Until today, when Mike Lilley of the Sunlight Policy Institute of New Jersey released a study called “COUNCILMAN SPILLER, MAYOR SPILLER, GOVERNOR SPILLER: NJEA Members Run for Office,” which posits that Sean Spiller’s campaign for mayor constitutes a “massive conflict of interest.” Lilley asks, “at what point does such a conflict of interest become detrimental to the state’s political order? “

Good question.

First, let’s look at the list of people/organizations that have donated to Spiller’s campaign. If you go to this link  for information from ELEC and type in “Sean Spiller” you’ll see the following donors and how much money they contributed to his mayoral campaign. Interestingly, few are from Montclair. Of course, NJEA is in there: President Marie Blistan donated $1,200 and NJEA itself gave him $8,200. A couple of other PAC’s are listed too.

But why did Governor Phil Murphy give Spiller’s campaign $2,600? Why did Jersey City Mayor Steve Fulop donate $600? Why all those benefactors from Piscataway and Red Bank and Chapel Hill?

Mike Lilley has a theory: NJEA has a long-term plan to train members to run for public office and “SPCN [Sunlight Policy Center of New Jersey] believes that New Jersey citizens should be aware of and concerned about these actual as well as perceived conflicts of interest, especially for high-ranking chief executives like mayors.  The NJEA has spoken publicly about someday electing a member to the governor’s office. SPCNJ asks whether a Governor Spiller would be right for New Jersey.” 

Lilley thinks not.

Let’s look back to Chris Christie’s 2009 election when NJEA was supporting incumbent Jon Corzine. The union employed “traditional tactics of outspending and out-organizing the competition” but lost badly. The next 8 years were tough. At Christie’s urging, 59% of towns voted down school budgets (a new law allows school boards to not put the annual budget to vote if it stays below the 2% cap) and the Legislature passed a tenure and pension reform bill that the union resents. Thus, writes, Lilley, “[t]he NJEA concluded that it was not enough to endorse politicians and use its political clout to keep them in line.  That had not worked. So the NJEA decided the answer was to elect its own members to public office.”

To that end NJEA leaders started the “Political Leadership Academy” (PLA), which trains and supports union members who want to run for office.  Why? Lilley quotes an NJEA post:

“Those who hold public office set priorities.  They decide, for example, whether to fully fund public schools or give tax breaks to millionaires.  It’s up to us to elect leaders who set the right priorities. It’s no longer enough to lobby decision-makers. We must become decision-makers.”

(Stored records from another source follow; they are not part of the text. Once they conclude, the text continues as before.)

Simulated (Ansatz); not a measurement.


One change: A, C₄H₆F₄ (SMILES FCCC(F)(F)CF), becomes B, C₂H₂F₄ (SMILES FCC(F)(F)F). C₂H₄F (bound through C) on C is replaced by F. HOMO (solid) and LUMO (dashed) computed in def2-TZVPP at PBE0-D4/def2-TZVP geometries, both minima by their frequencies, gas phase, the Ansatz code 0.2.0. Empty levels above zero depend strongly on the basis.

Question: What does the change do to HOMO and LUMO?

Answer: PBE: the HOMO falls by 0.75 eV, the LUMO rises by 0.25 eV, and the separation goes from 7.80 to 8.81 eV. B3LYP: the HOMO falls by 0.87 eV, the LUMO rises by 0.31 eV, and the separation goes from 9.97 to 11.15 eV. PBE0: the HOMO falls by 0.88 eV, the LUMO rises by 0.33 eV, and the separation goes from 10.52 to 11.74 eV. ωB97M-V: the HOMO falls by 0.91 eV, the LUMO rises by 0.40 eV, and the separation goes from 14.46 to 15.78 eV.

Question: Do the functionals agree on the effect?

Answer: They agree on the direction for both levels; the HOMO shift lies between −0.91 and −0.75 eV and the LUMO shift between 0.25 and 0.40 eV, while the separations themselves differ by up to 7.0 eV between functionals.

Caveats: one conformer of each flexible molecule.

Lilley explains why he sees this as a conflict of interest:

Given that taxpayer dollars fund the NJEA, it is problematic that these dollars are being used to train and elect members of a special interest that expects those elected officials to advance the interests of the special interest – not the taxpaying public they are supposed to represent.  In this way, every NJEA member that is trained, supported and elected by the NJEA represents a conflict of interest.  That’s 1,310 potential conflicts of interest over the last five years.  Not only can this result in actual consequences if pro-NJEA bias seeps into policy decisions, but there is also the perception of a conflict that erodes public trust in the institutions of democratic governance.  It begs the question: At what point does a special interest become too politically powerful?

PLA’s “most famous graduate”? Sean Spiller, currently Vice President of NJEA. He’s been in the central office for seven years. Over that time he’s made $2,187,059. And, as current VP, he’s next in line for President of NJEA. (Current President Marie Blistan makes just under $400K a year, not including far more generous benefits than the rank and file). 

Spiller has already gotten into a bit of trouble in Montclair. Lilley recounts when Spiller, as a Montclair councilman, was appointed to the Board of School Estimate, which approves the district’s annual budget. A local citizens’ group protested so NJEA attorneys mounted “a protracted legal battle.” The NJ Superior Court ruled that “Spiller’s service on the [Board of Estimate] was a violation of the conflict of interest laws” and Spiller was removed from that Board for “his conflicting fiduciary duties to both the citizens of Montclair and the members of NJEA.” 

Now, writes Lilley, Spiller is “seeking to create an even greater conflict of interest by becoming mayor.”

How?

In Montclair, the mayor appoints the school board, which is charged with representing its citizens’ interests in collective bargaining and developing the school budget.  Sitting on the other side of the bargaining table from the school board is the [Montclair Education Association], an affiliate of the NJEA, to whose members NJEA Vice President Spiller owes a fiduciary duty to advance and protect their interests.  So Mayor Spiller would appoint a school board that negotiates with the MEA, an affiliate of the NJEA, an organization led by Vice President Spiller.  

In addition, the Montclair mayor chairs the Board of Estimates and appoints two council members to serve. The other two come from the mayor-appointed school board. “If Spiller’s presence as a single, appointed member of the BoSE violates conflict of interest laws [as the Superior Court ruled], then his presence as mayor and his ability to appoint ALL of the other four members, and thus control the entire five-member BoSE, presents an even greater conflict of interest.” 

Why would Spiller try this power-grab, given the Court’s previous ruling? 

 Perhaps Spiller is counting on the vaunted get-out-the-vote capabilities of the NJEA and MEA to catapult him to the mayor’s office regardless of any ethical concerns. Perhaps he is counting on the fact that he will (again) be provided with top-notch NJEA lawyers for free, while private Montclair citizens would (again) have to mount an expensive lawsuit to vindicate their concerns. But the bottom line is that NJEA Vice President/Mayor Spiller presents both actual conflicts of interest and the appearance of such. No doubt another protracted litigation battle will ensue, with all the negative news and public disputes aired and a perpetual cloud of accusation and recrimination hanging over Montclair politics. Why would Spiller choose to put the town through this?

When NJEA started the Political Leadership Academy an officer mused, “we need NJEA members running for office at all levels of leadership. And who knows? An NJEA member sitting on a school board today, may one day become our governor.” 

Governor Sean Spiller. Maybe that’s the endgame.